As the Trump administration looks to expand its dubious plans to deport immigrants to foreign lands, they’re apparently looking to war-torn countries with poor human rights records to essentially serve as deterrents for future immigrants.
Having already sent nearly 300 immigrants — who’ve been framed as hardened criminals despite many of them appearing to have no criminal record whatsoever — to El Salvador’s brutal CECOT prison, the administration is planning to expand its deportations to Libya, NBC News reported. On Wednesday, a federal judge ruled that imminent deportation flights to Libya, or any other third country, without due process would violate his temporary restraining order.

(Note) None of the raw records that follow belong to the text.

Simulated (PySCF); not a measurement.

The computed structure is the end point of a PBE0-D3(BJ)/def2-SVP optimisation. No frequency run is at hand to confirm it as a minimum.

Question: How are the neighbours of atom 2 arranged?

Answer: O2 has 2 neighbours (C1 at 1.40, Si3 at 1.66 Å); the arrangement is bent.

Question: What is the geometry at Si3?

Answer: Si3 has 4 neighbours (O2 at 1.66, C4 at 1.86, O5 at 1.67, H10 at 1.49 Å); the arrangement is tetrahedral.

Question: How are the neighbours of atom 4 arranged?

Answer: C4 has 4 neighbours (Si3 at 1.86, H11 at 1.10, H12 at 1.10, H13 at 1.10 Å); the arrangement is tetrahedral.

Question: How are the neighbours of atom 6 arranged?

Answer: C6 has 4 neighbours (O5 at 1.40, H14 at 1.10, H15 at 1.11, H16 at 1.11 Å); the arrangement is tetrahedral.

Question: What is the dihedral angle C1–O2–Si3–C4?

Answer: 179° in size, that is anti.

It’s noteworthy that top Libyan officials denied that any arrangement is in place to accept immigrants from the United States, though the country’s provisional government suggested that “some parallel parties that are not subject to legitimacy” could be involved.
At the moment, Libya is effectively divided into two factions that are fighting for control of the country, which has been wrought by war and strife after the U.S.-backed coup that dislodged Moammar Gadhafi in 2011. Libya’s treatment of immigrants has been decried by human rights activists, and, given the dehumanizing things Trump has said to malign immigrants — such as his claim that they are “poisoning the blood” of the U.S. — it’s fair to wonder whether the administration sees Libya’s brutality as a benefit in this case.
And the same goes for Rwanda, whose foreign minister recently confirmed that his government was in “early talks” with the Trump administration about accepting immigrants. As multiple critics of such a deal recently explained to NPR, Rwanda is also plagued by human rights abuses:
Even without the expense, critics say Rwanda’s abysmal rights record under President Paul Kagame means it’s no place to resettle people.
“Rwanda under the long-ruling Kagame dictatorship is simply not a safe country, it’s a totalitarian police state by any standard,” said Jeffrey Smith, founder of pro-democracy nonprofit Vanguard Africa.
Michela Wrong, a journalist and author of a book on Rwanda, also said the country is not a suitable place to send deportees.